Subject: Re: pmap woes
To: None <mcr@sandelman.ocunix.on.ca>
From: Gordon W. Ross <gwr@mc.com>
List: port-sun3
Date: 06/18/1996 10:09:56
> Date: Mon, 17 Jun 1996 23:12:55 -0400
> From: Michael Richardson <mcr@sandelman.ocunix.on.ca>

>   So, I couldn't sleep last night and spent several hours trying to
> put my machine into a bad state so I could debug stuff.
>   I made some headway. I wasn't very successful at discovering
> precisely which page was bad.... Just now, things screwed up again, in
> a way that "more" dies, so I hit 'pmap_debug' and captured...
>   gdb told me that 0x20020047 was the PC when things where dying.
>   Search down for 'set_pte' --- that is where things die. I note that
> set_pte is not called at all until that point...

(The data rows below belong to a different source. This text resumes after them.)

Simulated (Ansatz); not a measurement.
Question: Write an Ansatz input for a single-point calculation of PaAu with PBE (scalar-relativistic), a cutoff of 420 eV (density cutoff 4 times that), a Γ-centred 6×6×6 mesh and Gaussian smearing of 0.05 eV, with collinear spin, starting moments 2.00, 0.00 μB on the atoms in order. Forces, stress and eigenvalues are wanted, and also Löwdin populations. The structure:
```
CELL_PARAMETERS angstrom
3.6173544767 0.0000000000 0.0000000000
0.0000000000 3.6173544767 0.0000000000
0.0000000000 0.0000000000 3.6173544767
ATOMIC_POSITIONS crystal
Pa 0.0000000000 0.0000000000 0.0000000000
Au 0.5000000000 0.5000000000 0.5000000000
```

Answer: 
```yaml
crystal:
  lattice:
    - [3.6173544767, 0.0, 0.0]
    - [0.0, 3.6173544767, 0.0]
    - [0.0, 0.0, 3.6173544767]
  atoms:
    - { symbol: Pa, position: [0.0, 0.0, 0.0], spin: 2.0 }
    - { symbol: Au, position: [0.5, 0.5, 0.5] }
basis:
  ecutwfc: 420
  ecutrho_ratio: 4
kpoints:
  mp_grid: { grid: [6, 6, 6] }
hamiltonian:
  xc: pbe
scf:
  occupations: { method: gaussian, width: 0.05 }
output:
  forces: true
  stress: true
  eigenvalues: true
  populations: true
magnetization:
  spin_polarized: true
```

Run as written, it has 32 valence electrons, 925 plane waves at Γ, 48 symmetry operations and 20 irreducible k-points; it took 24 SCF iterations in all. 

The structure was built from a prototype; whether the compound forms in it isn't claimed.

That looks like the address where some shared library is mapped.
I would try to figure out how it got there.  The best way I've found
to locate "wrong page mapping" has been to put a kernel breakpoint
in trapsignal, and look at the virtual address passed as the "code."
Then I look at the user-mode registers (use ddb to print the first
part of the PCB at p_addr for the current process) and look back
in the user-mode stack to find the first call to a shared library
function.  Then, I disassemble forward from there (follow calls)
until I see where the shared library stub jumps off into space.
That typically happens because the page that should have had data
that was fixed up by ld.so instead contains garbage. (i.e. instead
of pointers to shared library functions, you find strings!)

It is not trivial to locate the page with a bad mapping, but I've
found that under controlled conditions, the same VA will have the
incorrect mappings almost every time.  When I observe the early,
"getty coredump" problem, the bad mapping is at 0x20a2000.  That
address should contain the 2nd page of libutil.so but has junk.
I've tried to figure out why this happens using pmap_watch_va:
  db> w pmap_db_watchva 0x20a2000
  _pmap_db_watchva                0xffffffff      =       0x20a2000
but there appears to be a lot of activity at that VA, so there
was not an obvious "bad guy" in the resultant trace...

Another thing that helps for reproducing this bug is to whack the
code that determines the memory size (sun3_startup.c:378) so it
just slams a memory size of 0x3FC000 (4MB-16K) to make memory
more scarce.

I have some ideas about how to detect unwanted recursion in the
pmap code.  That fact that this problem appears more frequently
with interrupts enabled in the si driver makes me suspect that
there may be a "missing protection" somewhere in the pmap code.
I'll pursue that...

Gordon